5 Common Traits Shared by Start-Ups & Turnarounds

At first sight, a start-up and a turnaround environment appear to be at the opposite ends of the development cycle spectrum. But after looking a little closer, you’ll find that’s actually not the case. In fact, start-ups and turnarounds share many common attributes, including:

  1. Management Issues
  2.  Limited Cash Flow
  3.  Urgency to Achieve a Goal
  4.  Problems With Process & Organization
  5.  Struggling Sales

Let’s take a closer look at each of these:

1.    Management Issues

Both turnarounds and start-ups require a unique breed of executive; one that won’t necessarily be a long-term player at the  company.  However,  many  times,  experienced managers come in from large corporations – and yet rarely survive for a variety of reasons:

•    They don’t have the resources they are accustomed to having.
•    Their experience is with well- established business processes, whereas all processes must be built from the ground up in a start-up, or re-tooled in a turnaround.
•    They are forced to delve into a level of detail they never had to deal with before.
•    They must act with urgency with limited access to financial resources.

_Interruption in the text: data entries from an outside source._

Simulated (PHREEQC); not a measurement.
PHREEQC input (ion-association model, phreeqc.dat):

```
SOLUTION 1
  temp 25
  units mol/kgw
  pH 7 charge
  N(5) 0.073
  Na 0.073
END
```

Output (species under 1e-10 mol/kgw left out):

In start-ups, many times founders also serve as CEOs. While they are excellent business developers and evangelizers (i.e. they have vision and product knowledge), they often don’t perform well in company management due to lack of experience, background, and skill set.

Regardless of whether an entity is a start-up or in a turnaround situation, finding an independent leader with the financial acumen to mitigate cash flow exposure while seeking financing; the technical background to fully understand the product / markets; the knowledge of manufacturing / product development in a cost effective manner; and the ability to execute is extremely rare. Perhaps that’s why 90% of companies in turnarounds have to change the CEO and management team either before or during the restructuring phase. Likewise, approximately 90% of start-ups change CEOs at least once in the first years of existence.

So what does an ideal CEO look like? It’s a similar profile for both start-ups and turnarounds:

•    Generalist – Exposed to complex and multiple environments
•    SME experience – 100-1000 peers
•    Sense of urgency – Ability to make decisions quickly
•    Leadership – Ability to drive the team
•    Analytical  –  Ability  to  discriminate  and  make  priority adjustments
•    Curious, creative – Does not remain blocked by hurdles
•    Operational – Hands on
•    Entrepreneur, autonomous – Has a “get it done” rather than “have it done” attitude

When it comes to management at either a start-up or in a turnaround situation, avoid hiring those with sector expertise or who are specialists. Specialists can be found internally. The key to success is to have a CEO with general multi- function and multi-sector experience. A non-specialist CEO will have a fresh eye and therefore be able to make a positive impact.

2.    Limited Cash Flow

Start-up and turnaround companies are both in negative cash flow situations. Therefore, both types of entities need to maximize the efficiency of each dollar spent and minimize the cash burn in terms of expenditures and investments. Internal and external processes must be optimized and business development efforts boosted.
 

3.    Urgency to Achieve a Goal

Besides cash, time is also limited. Both start-ups and turnarounds have a limited time frame in which to maximize business and organizational efficiency, and make the transition from a negative cash flow situation to a positive one.

However, the time frame for a start-up is slightly longer – two to three years – to survive beyond the critical state. For a turnaround, the time frame is typically one to two years. Other ways they differ? In a start-up environment, the executive team should be focusing first on product feasibility and industrialization, then business development; whereas in a turnaround situation, the first phase should involve reorganization and the second turning a negative cash flow into a positive one.

4.    Problems With Process & Organization

Generally speaking, a turnaround and start-up are at totally different points on the life cycle of a business bell curve. But surprisingly, many of them share the same issues with process and organization, including losing focus on commercialization, which is the driving revenue of a company.

To combat this problem, a start-up has to focus on building up and implementing product development first and then on other business processes second. A turnaround, however, can simultaneously reorganize all of its business processes, as well as organizational and industrial flows. Regardless, both have urgent needs to review and implement new processes, drive a culture of continuous change management, and concentrate on recruitment in order to build up a high-performing management team (both at the top and in the middle).

5.    Struggling Sales

Both start-ups and turnarounds struggle in  the  sales  arena. For start-ups, the picture is a little more challenging. After all, developing sales from scratch is far more difficult than developing sales in an existing market. The sales problem in turnarounds is somewhat different. These entities need to stop selling products with negative or insufficient margins in order to shore up the cash bleed. This short-term shrinkage decreases sales and therefore must be very quickly followed up by business development efforts into existing and new (international) markets. In both cases, there needs to be competitive product positioning, a focused marketing effort, and an efficient sales organization in place to enable successful business development.